Race Report: The Challenge Irazu 40K, Costa Rica
After spending the week as a beach bum in Tamarindo, I returned to the Central Valley to participate in a 40 kilometer adventure run. It was much like my Turrialba 21k race, just twice as far.
I knew the course was going to be insane by my standards. With 5643 feet of climbing, I was really just hoping to finish the race and have some fun.
The weather was so-so. It was overcast at the start location with a little wind chill. Most people were wearing jackets, some even with gloves and beanies. In Costa Rica??? Ya, I know.
The race began at 9186 feet so we were already way up there! I later found out that at our highest point we reached 11,210 feet, roughly the same elevation as the peak of Mount Hood in Oregon.
I placed my confidence in my training I had done up to this point and especially in my hike/run of Mount Chirripo the week before to take me through this race.
I decided to go with shorts, my Fleet Feet Bend tech tee, an extremely light and stoable North Face windbreaker, one Nathan handheld water bottle, and 6 gels that cost me $3 a piece! I tried to bring a big bag of gels down to Costa Rica but since I didn’t check a bag airport security screwed me. Apparently they thought I was a risk to national security.
Me and Julio were again racing partners. We didn’t do much warmup, just bounced around a little bit. The gun goes off and off we go! There were three distances; 40K, 20K, and 10K and we all started at the same time, 9am. There was an 80k option that started at 5am, no thank you.
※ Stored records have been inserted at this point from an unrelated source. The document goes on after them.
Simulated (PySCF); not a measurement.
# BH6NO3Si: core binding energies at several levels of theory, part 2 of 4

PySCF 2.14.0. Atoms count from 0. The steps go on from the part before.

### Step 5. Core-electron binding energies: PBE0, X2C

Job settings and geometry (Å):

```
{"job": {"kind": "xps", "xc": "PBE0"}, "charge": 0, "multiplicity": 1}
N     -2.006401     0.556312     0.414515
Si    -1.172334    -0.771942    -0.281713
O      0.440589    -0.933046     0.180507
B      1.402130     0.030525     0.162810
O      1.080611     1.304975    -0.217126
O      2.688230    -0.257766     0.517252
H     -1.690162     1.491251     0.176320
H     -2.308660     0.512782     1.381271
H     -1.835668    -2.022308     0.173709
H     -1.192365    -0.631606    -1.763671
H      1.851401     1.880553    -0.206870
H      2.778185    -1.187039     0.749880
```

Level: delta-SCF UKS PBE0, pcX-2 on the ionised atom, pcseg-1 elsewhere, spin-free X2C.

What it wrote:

I take off slowly and try to settle into a pace. The first 5k was a gradual uphill climb on road. I would still consider myself a road guy so I felt comfortable here.
At the 5k mark we make a left onto a dirt trail and here started the steep climbs. It was hard to tell how I was doing as I didn’t know what distance most of the folks were running. I ran most of this next 5k portion, hiking only the steepest sections. I was already catching some of the carnage from the overly excited 10Kers who were already blowing up. There were actually a few Americans running the 10K, they of course were getting owned, wearing hydration packs, energy gel belts, compression everything, and all of the top of the line gear that most American “runners” have but seldom use or need.
At the 10K mark we had reached the top of the first big climb, the 10Kers headed for the finish, the 20Kers started their loop, and the 40Kers began a crazy downhill assault on the quads. I stopped briefly at an aid station, grabbing some water and gatorade. These liquids were basically little balloons that you tear a piece off with your teeth then down the liquid. I squeezed them into my water bottle and tried to do a good job of conserving what I could. I felt like I was pretty well hydrated throughout and only ran out of liquids once and only for a few minutes.
My constructive criticisms of this race are that the aid stations were fantastic but the signage for staying on course were not very good. I was constantly questioning whether or not I was on the right path. Every 2k or so there would be a small sign maybe 6 inches by 12 inches with an arrow hanging on some obscure fence post. I slowed up a few times to make sure that other runners were following the same route. I know it happens all the time to people but I realized that for me it would be an absolute nightmare to go off track during this type of race. Talk about taking the wind out of your sails…I think it would more likely completely sink my ship.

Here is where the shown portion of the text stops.